The current issue of Science has an article about tropical cyclones in a warming world. It can be found on the Science site [LINK], or on Peter Webster's web site [LINK]. Here's the info:
Webster, P.J., G. J. Holland, J. A. Curry, and H.-R. Chang, 2005: Changes in Tropical Cyclone Number, Duration, and Intensity in a Warming Environment, Science, 309 (5742), 1844-1846.
The findings are actually not too surprising given the recent studies reported here and all over the news. The study looks at the last 30+ years of tropical cyclone frequency and intensity and does a statistical analysis of it, comparing it to SST. There is a warming SST throughout the tropics, but there doesn't seem to be a significant relationship to more frequent cyclones, except in the north Atlantic. However, there is a significant trend toward more intense cyclones (category 4 and 5) over the same time and in all parts of the tropics. The maximum intensity isn't increasing, at least as measured by maximum wind speed, but there are more and more big cyclones.

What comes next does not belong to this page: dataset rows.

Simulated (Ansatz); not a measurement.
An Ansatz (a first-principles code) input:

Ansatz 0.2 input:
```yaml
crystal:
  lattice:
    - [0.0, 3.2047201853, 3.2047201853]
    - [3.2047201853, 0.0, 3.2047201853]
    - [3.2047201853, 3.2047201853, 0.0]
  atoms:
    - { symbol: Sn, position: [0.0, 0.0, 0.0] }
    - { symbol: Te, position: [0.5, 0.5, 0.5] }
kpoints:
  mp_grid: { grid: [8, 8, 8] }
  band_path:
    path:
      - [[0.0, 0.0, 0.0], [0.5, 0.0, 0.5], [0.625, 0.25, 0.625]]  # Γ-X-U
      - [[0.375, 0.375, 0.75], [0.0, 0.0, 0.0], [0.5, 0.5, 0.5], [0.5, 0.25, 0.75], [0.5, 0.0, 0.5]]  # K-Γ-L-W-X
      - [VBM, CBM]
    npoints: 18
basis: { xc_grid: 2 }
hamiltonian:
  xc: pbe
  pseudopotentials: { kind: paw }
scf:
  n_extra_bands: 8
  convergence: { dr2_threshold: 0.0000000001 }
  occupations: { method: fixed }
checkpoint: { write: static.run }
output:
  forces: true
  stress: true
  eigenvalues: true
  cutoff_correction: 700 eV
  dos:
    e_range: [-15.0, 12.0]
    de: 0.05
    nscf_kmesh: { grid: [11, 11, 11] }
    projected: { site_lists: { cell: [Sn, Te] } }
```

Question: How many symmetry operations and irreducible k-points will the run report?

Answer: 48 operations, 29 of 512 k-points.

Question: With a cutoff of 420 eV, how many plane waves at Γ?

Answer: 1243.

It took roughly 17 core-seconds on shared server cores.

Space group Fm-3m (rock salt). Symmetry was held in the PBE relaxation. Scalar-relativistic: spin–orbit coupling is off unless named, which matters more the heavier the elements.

For those of you who don't mind reading technical writing, check out the article. It has lots of references to other relevant work, including the scientific basis for the controversy over this topic.
The authors can't rule out long-term oscillations as the cause of the trend, but their statisitics seem to point to a much longer period than the literature has usually found in cyclone activity. The conclusion is that the number of hurricanes doesn't seem to be related to the warming SSTs (and thus global warming), but the strength of those hurricanes is increasing, and is probably related to global warming. This is important for people because it tells us that we need to prepare for more Katrina-like storms in the future; not just in New Orleans, but across the entire gulf coast and southeastern coast. Other parts of the world also need to prepare for more large hurricanes, like Japan, Taiwan, and Mexico.